South Koreans Rally Against Troops to Iraq

Author: 
Agencies
Publication Date: 
Sun, 2003-12-07 03:00

SEOUL/WASHINGTON, 7 December 2003 — Some 3,000 people rallied near the US Embassy here yesterday to protest the South Korean government’s decision to send troops to Iraq, witnesses said.

The protesters braved freezing temperatures and gusting winds to chant anti-US and anti-government slogans on the pavement, some 150 meters away from the US Embassy compound.

“No troops to Iraq,” they shouted while waving banners. The protestors included activists, workers, students, teachers, farmers, street vendors and representatives for the urban poor.

They also chanted slogans opposing a free trade agreement with Chile and opening the market to agricultural imports.

Companies of riot police, who outnumbered the demonstrators, formed human barriers to block roads leading to the embassy.

Last month South Korean President Roh Moo-Hyun said he would consider sending around 3,000 troops, mostly non-combatants, to Iraq -- far fewer than the US requested.

More than 400 non-combatants from South Korea are already in Iraq.

The sensitive US request for more troops has split South Korean public opinion and the issue is heating up after an attack killed two South Koreans in Iraq and injured two others six days earlier.
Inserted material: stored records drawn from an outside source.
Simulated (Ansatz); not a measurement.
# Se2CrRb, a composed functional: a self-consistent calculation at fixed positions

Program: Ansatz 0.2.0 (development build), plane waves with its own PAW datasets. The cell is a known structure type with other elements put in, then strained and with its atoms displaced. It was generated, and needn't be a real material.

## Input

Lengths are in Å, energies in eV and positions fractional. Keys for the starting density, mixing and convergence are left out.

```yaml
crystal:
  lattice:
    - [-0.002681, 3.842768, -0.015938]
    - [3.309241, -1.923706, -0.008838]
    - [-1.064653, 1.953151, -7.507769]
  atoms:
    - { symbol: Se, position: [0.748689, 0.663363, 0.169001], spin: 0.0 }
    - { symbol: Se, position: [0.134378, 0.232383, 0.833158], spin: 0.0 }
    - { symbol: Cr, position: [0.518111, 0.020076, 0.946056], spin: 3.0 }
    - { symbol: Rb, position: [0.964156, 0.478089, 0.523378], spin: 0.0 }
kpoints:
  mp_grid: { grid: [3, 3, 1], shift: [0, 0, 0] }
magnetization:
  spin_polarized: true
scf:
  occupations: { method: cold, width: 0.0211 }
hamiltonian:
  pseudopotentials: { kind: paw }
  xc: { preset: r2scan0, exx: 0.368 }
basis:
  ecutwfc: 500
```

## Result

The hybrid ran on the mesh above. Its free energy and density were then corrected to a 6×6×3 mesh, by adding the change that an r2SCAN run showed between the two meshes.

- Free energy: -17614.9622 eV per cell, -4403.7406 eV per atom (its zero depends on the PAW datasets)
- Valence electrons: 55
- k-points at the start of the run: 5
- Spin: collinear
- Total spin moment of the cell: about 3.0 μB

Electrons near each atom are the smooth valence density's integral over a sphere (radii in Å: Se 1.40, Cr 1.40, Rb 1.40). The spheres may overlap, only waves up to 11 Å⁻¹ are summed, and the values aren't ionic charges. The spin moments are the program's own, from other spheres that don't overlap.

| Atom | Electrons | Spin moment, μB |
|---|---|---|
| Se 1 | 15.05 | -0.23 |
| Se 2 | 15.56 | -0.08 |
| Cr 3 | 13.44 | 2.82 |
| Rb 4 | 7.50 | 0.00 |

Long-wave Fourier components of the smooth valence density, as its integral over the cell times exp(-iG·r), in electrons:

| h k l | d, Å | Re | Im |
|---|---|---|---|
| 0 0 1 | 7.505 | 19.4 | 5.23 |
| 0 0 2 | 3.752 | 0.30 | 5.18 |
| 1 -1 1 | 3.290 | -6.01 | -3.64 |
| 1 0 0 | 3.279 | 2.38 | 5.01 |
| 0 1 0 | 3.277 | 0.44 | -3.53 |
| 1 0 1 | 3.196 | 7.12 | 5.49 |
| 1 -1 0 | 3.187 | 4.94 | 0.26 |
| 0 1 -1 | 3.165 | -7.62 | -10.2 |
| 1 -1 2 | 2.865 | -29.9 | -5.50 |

The four electrical company workers from Seoul were ambushed in their car on a highway near the Iraqi town of Tikrit.

In an unrelated development, US Secretary of State Colin Powell discussed North Korea with his Chinese counterpart but there is still no firm date for a second round of six-party nuclear talks.

In a telephone call to Foreign Minister Li Zhaoxing, “We had a discussion about the progress we were making toward the next six-party meeting, which we hope will be in the not-too-distant future,” Powell told reporters.

But when asked about a firm date for the talks, he replied: “Not yet, no.”

US President George W. Bush and Chinese Premier Wen Jiabao are expected to discuss the issue when they meet at the White House next Tuesday.

The US, South Korea and Japan held working level discussions in Washington this week on North Korea but those did not produce a breakthrough either.

State Department deputy spokesman Adam Ereli said that despite the lack of a date, the US-hosted meetings were useful. The US, South Korea and Japan are “ready to convene a second round before the end of the year and believe that is possible,” he said.

“I think it was understood that the timing of the talks is a decision on which all parties must agree and that North Korea has not yet agreed to specific dates for the talks,” he said.

But other US and Asian officials, while not ruling out a second round this month, have said it looks likely the next round will be delayed until January or February.

US officials said the US and other countries involved in the planning — China, Russia, South Korea and Japan — are trying to agree in advance on a statement that would be issued at the conclusion of a second round of talks.

This means the results would be “pre-cooked” even before the parties convene.

A first round of six-way talks was held in Beijing in August but ended inconclusively.

The current nuclear crisis began in October 2002 when U.S. officials said Pyongyang had privately admitted pursuing a clandestine nuclear weapons program that violated its international agreements.